Mark Levenson has a deep understanding of the sacrifices American soldiers made during WWI.
“My great uncle Benjamin Rutstein served in World War I and he was killed on July 15, 1918,” Levenson said.
Levenson, whose family is Jewish - some who immigrated from Russia, says his great uncle made the ultimate sacrifice during the war to protect American liberties.
“America was free America was democracy. It was open to all,” he said.
Veterans Day this year comes 100 years to the day after the end of WWI.
During a Veterans Day Centennial ceremony at the State House Sunday Levenson was among those who gave solemn remarks along with Lieutenant Governor Karyn Polito, other dignitaries, vets and service members.
Lt. Gov Karyn Polito: “We believe in this country so deeply and so greatly that there’s sacrifice was worth it.”

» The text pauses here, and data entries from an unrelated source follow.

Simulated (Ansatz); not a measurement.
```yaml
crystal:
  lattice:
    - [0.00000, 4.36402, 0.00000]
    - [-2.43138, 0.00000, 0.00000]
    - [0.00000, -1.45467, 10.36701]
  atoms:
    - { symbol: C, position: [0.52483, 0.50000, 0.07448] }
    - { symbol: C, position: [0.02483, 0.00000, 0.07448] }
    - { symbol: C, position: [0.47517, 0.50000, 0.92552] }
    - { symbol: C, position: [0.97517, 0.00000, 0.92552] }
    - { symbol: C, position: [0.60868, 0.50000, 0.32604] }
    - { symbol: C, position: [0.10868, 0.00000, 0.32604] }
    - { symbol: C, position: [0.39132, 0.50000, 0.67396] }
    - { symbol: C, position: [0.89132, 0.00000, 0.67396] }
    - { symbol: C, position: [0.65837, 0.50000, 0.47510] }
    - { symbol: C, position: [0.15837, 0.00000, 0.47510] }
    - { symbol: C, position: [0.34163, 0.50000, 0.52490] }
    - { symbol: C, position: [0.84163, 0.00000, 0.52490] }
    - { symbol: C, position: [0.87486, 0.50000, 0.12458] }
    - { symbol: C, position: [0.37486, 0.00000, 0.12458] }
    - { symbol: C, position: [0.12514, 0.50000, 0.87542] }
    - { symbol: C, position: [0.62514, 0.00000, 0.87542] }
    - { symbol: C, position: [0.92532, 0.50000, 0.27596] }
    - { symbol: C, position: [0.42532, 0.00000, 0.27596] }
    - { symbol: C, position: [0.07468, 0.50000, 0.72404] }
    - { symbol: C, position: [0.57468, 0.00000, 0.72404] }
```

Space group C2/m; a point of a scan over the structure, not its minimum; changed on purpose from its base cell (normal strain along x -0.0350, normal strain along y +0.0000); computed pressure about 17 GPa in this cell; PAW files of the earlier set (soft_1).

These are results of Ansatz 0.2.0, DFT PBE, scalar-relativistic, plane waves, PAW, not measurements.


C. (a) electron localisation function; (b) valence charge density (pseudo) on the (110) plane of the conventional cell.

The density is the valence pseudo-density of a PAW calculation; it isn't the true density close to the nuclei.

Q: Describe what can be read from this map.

Former Prisoner of War Timothy Sullivan lit a candle in honor of all Prisoners of War.
“I went on a 10,000 foot parachute ride. Got captured immediately,” Sullivan said. “Taken it to Hanoi the next morning.”
For Sullivan this day is about learning from the past.
“World war one was supposed to be the war to end all wars,” Sullivan said.
But WWI did not end all wars. Many more would follow, many more people would serve and many would not come home.
“All the veterans who fought and also for our country service and sacrifice,” Levenson said.
The event was hosted by the Department of Veterans Services.